Engineering a platform for what comes next: The technical architecture behind Thuraya-4
Adnan Al Muhairi
CTO of Space Services, Space42
Building a geostationary satellite typically means defining services first, then engineering hardware to deliver them. We reversed that sequence. Thuraya-4 had to support 16 products we hadn’t yet designed. That single requirement drove every technical decision, from spacecraft bus selection to onboard processing architecture.
The solution required rethinking how we architect satellites. Instead of fixed hardware configurations, we needed flexibility. Instead of purpose-built systems, we needed adaptability. The answer was software-defined architecture taken further than we’d attempted before.

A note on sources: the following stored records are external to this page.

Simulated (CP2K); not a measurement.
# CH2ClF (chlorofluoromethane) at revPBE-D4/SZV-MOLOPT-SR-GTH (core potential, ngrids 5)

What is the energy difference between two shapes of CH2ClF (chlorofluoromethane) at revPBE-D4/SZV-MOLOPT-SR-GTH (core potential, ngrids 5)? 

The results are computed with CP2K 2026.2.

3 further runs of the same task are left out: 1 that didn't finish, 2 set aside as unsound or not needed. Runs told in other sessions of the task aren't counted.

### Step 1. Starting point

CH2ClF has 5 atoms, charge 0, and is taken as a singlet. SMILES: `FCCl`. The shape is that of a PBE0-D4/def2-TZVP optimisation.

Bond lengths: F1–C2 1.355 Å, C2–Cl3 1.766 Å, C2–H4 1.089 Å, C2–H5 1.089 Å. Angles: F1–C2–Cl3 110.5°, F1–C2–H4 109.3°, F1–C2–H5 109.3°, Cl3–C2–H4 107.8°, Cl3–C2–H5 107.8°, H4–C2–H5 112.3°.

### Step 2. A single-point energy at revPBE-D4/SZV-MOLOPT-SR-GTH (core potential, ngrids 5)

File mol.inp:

The software-defined solution
We chose Airbus Defense and Space’s Eurostar Neo as our foundation. The all-electric architecture provides power efficiency and extended operational life, but the critical decision was committing to a fully software-defined payload. Signals route through virtualized network functions running on onboard processors. The satellite reconfigures coverage, allocates power, and optimizes modulation schemes through software updates rather than physical modification modifications.
This architecture delivers three core capabilities. The 12-meter antenna system, the largest L-Band feed system Airbus Defense and Space has deployed to date, works with onboard processing to steer beams dynamically based on real-time demand patterns. Adaptive modulation automatically adjusts transmission parameters to maintain quality of service across varying atmospheric and geographic conditions. Carrier aggregation across 3,200 channels enables dynamic power allocation, distributing capacity based on traffic patterns rather than static frequency plans.
The tradeoff is system complexity. Software-defined architecture requires sophisticated ground control systems and careful orchestration of virtualized functions. We accepted that complexity because it allows the satellite to evolve with emerging standards and customer requirements throughout its operational lifetime.
Integration architecture
The value of a software-defined satellite depends on how it connects with terrestrial systems, cloud infrastructure, and edge computing environments.
Thuraya-4 integrates with virtualized network functions that enable seamless handoffs between satellite and terrestrial networks. The onboard processing capabilities support edge computing by moving computational tasks closer to data sources, reducing latency for time-sensitive applications. We designed native compatibility with emerging 3GPP non-terrestrial network standards. As those standards mature, the satellite’s architecture allows us to implement new protocols through updates rather than hardware replacements.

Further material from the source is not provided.